Procedures also commonly known as stored procedures can be defined, in a simple way, as a reusable block of code that represents a specific business logic stored in a schema. Just a quick example, as an HR manager that is responsible for staff remuneration and payroll; you would have periods where you might want to increase staff salary, change their pay grade, and different other related sub-processes. Achieving this manually (updating) would be very time consuming, cumbersome, and error-prone. With a simple procedure, this can be achieved quite easily at any time the need to perform that particular operation arises.

Let's get right into it.

As we all know, we have different types of databases, but this article would focus on procedures as it relates to Oracle RDBMS. No need to worry, across all databases running on standard SQL, you would only experience little syntactical differences. The examples in this article use the common HR schema and you can practice here. We are going to start by writing a procedure that takes in an employee ID and returns the employee's name.

Syntax

Generally, procedures have 2 parts which are the specification (spec for short) and its body.

Procedure Specification

The specification of the procedure serves as the entry point into the procedure. It contains, the procedure name, the parameters related to that procedure (Inputs and Outputs), as well as other optional clauses used to describe the procedure. The specification always starts with the keyword PROCEDURE and ends with a parameter list which is optional. The parameter list contains the input and output variables for that procedure. Procedures that do not require any parameter list have their specifications written without parenthesis.

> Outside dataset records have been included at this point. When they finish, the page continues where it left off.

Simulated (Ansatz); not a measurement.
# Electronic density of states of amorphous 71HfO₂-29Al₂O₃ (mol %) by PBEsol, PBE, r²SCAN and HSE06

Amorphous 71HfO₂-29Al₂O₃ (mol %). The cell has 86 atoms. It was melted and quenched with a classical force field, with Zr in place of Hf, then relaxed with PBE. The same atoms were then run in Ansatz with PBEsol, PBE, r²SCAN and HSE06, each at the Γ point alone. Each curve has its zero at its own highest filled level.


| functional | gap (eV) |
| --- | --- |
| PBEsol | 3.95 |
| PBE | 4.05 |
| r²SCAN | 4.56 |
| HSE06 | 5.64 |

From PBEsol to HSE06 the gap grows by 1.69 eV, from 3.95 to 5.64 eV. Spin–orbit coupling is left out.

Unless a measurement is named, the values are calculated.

As opposed to functions, procedures can have multiple outputs or none at all. Most times, procedures contain parameters because we need to do similar things but with different data. The procedure with the parameter list sample below has 2 parameters; an input parameter (employee ID with a number datatype) and an output parameter (employee name with a varchar2 datatype). The IN and OUT indicators specify if that parameter is an input into the procedure or an output from the procedure.

-- procedure specification sample

procedure get_emp_name(v_id in number, v_emp_name out varchar2)

The code snippet above shows a procedure specification with a parameter list. Each parameter is separated with a comma while the snippet below shows a procedure specification without a parameter list.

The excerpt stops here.